William Morrow ($25.99)
by Bryan Miller
Often the horror genre implores its readers to embrace some level of delightful hokum. Fantastical events become the fulcrum around which the story pivots. The supernatural turns toward metaphor, provides a shocking contrast to reality, or at worst becomes an end in itself.
For Paul Tremblay, the horror creeps out of the spaces between the explanations we craft to reconcile irrational occurrences. In his latest novel, Disappearance at Devil’s Rock, the unthinkable situation is the disappearance of a child. Teenage Tommy Sanderson sneaks off to a nearby state park to drink illicit beers with his friends, but vanishes into the woods. His nervous pals Josh and Luis phone Tommy’s mother, Elizabeth, in the middle of the night to ask if he happened to come back home—they haven’t seen him since he ran off into the darkness without a word.

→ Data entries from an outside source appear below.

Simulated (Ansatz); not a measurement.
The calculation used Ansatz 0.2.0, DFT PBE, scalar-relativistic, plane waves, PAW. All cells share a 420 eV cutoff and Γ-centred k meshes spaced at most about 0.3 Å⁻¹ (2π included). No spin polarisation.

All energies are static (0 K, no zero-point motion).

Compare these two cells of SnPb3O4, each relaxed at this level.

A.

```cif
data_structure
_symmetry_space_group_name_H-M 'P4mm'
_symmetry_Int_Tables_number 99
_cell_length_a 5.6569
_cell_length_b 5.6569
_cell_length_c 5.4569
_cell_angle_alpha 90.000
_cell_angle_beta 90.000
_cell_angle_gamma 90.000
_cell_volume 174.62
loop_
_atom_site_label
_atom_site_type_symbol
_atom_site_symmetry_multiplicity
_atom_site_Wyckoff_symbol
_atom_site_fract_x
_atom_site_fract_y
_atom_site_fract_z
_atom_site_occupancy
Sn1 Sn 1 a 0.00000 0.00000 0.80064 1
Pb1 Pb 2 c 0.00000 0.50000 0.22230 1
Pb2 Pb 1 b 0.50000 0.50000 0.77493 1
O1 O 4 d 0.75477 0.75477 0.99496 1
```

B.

The novel begins as a missing-child narrative dealing in tropes familiar from both brooding thrillers and those pathos-drenched Oprah Book Club selections of yore: the calm but stern detective trying to navigate through a fog of misinformation; the bustling makeshift headquarters where volunteers form search parties; a carrion-scavenger flock of cameramen and reporters; stunned family members sorting through the detritus of a vacant bedroom and blaming themselves.
Tremblay’s deft exploration of the maddening nature of uncertainty distinguishes the book from standard fare, though. The increasing pressure of doubt pushes otherwise pragmatic characters to embrace rumor and superstition. Frustratingly fragmentary bits of information compel Elizabeth to explore her darkest imaginings. There are Tommy’s diary pages, which continue mysteriously appearing two and three at a time on the living room floor, and rumors of a shadowy figure seen lurking around the neighborhood—one she strains to connect to a wilting phantom she might have seen one night in a dark corner of her bedroom, a spectral shadow that look awfully like the missing Tommy.
The author torments his characters with the terrible weight of his questions, but ultimately he doesn’t skimp on the answers. As with his last novel—the exceptional Head Full of Ghosts, one of the best horror novels of the last couple decades—Tremblay is adept at knowing just how much to reveal so as to retain the essential mystery of the unknown without being vague or coy. In doing so, he achieves the disorienting effect of looping the reader into the same confounded paranoia from which the characters suffer. Without ever explicitly inviting the reader to make a leap of logic, he tricks us into doing it voluntarily. Like the great Shirley Jackson or, more recently, Brian Evenson, Tremblay is able to inspire the kind of dreadful doubt of our own perceptions that lingers, the shadow of a doubt that won’t die.